In December 2015, I was walking between classes, one earbud in with music blaring. It was clear that I had somewhere to be: finals were coming up, and as a freshman, I had worked them up in my mind to be so disproportionately difficult as to drown out all other things in life.
My anxiety had begun to consume me, churning my stomach at even the thought of my economics final. But the North Plaza preacher called out to me. He said “hey brother, good luck on your finals. I’m praying for you.”
As a Christian, the man’s words spoke to me: he had reminded me of the love of Christ and it helped take my mind off the finals. In that moment, I was thankful he was there.
That’s the only moment I have ever felt anything other than resentment for the hate-mongers that patrol North Plaza, taunting George Mason students with their signs.

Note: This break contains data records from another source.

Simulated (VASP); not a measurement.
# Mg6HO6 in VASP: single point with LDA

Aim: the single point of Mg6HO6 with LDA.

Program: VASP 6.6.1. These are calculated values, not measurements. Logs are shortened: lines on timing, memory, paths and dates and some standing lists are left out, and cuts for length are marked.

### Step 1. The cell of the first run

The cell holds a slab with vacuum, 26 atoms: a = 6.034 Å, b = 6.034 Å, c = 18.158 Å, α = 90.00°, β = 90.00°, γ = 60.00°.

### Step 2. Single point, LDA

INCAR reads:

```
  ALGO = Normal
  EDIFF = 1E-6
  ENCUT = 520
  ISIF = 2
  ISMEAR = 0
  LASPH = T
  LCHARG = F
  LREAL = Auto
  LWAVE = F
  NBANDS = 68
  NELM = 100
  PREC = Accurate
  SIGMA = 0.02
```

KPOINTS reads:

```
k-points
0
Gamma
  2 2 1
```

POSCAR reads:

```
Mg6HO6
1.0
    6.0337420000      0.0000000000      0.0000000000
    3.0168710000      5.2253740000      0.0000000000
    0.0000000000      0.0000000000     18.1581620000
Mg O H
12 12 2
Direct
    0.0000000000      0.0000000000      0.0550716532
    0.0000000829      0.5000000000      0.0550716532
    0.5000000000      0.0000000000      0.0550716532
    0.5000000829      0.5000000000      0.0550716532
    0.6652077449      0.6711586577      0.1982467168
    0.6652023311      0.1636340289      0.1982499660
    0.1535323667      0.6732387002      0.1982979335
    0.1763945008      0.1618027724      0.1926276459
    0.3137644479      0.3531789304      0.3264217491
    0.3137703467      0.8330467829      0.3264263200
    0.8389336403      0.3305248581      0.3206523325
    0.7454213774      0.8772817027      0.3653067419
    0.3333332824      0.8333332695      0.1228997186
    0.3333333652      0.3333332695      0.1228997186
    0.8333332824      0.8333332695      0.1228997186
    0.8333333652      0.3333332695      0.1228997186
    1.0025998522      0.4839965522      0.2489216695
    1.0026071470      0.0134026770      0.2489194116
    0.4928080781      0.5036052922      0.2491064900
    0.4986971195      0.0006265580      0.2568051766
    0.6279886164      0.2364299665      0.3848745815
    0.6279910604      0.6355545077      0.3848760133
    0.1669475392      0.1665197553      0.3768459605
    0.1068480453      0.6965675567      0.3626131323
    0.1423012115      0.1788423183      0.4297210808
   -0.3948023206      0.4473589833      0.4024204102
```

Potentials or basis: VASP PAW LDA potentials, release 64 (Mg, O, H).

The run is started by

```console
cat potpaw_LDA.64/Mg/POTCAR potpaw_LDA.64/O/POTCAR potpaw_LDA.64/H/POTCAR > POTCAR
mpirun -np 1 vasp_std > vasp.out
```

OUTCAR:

This isn’t an article about the legality of these preachers. The Constitution is clear on that front. Nor is it an article with the intent of “selling” Christianity to the people reading it. Fourth Estate is not a religious organization, and that’s not the point of this newspaper. I want to explain to you why I, as somebody who on paper has the same beliefs as those men in North Plaza, completely disagree with them when they preach hate.
The Bible, the document from which all Christian theology should derive, as Christians believe that it is the direct word of God, is very clear about the purpose of Christianity. In the book of 1 Peter (that’s “First Peter,” lest you make the same mistake Donald Trump did in a recent speech), Chapter 4 Verse 8 reads, “Above all, love each other deeply, because love covers a multitude of sins” (New Internatioal Version). If these men claim to belong to a religion that values showing love to others “above all,” their methods are completely wrong, as I believe they are.
In mis-representing this, the preachers in North Plaza have become no better than the Westboro Baptist ‘Church,’ a group that travels the country protesting military funerals with signs of gay slurs as a way of protesting advances in same-sex policies in the military.
Through people like these, Christianity is in danger of becoming a religion and a culture founded upon the hate of everybody that is different than its members instead of being one known for love and acceptance of all.
John 1:17 says that “For the law was given through Moses; grace and truth came from Jesus Christ” (NIV). If the Bible is to be believed, Jesus was the kind of man who spent his time trying to get to know some real scum-of-the-Earth types. The tax collectors that Jesus would eat dinner with were some of the worst of the worst.
However, these were the people that he wanted to minister to, so he brought them close and treated them with grace or forgiveness and told them the truth. He didn’t scream at them from the center of a plaza, but rather welcomed them in.
The word “Christian” literally comes from the name of Jesus Christ, and its followers purport to want to be able to live their lives more like Jesus did. Jesus would not stand in North Plaza, holding up signs telling people that they “deserve Hell.” Jesus would welcome them with open arms and spread love, just like the preacher did to me that in the one solitary instance when he offered encouragement instead of hate.
That is the path that they should be going down. Any other one is inauthentic and misrepresents not only Christians, but also our beliefs. I beg you to not allow the preachers who spew hate to become your mental image of Christians. That’s not us, and I resent them for making others think that it is.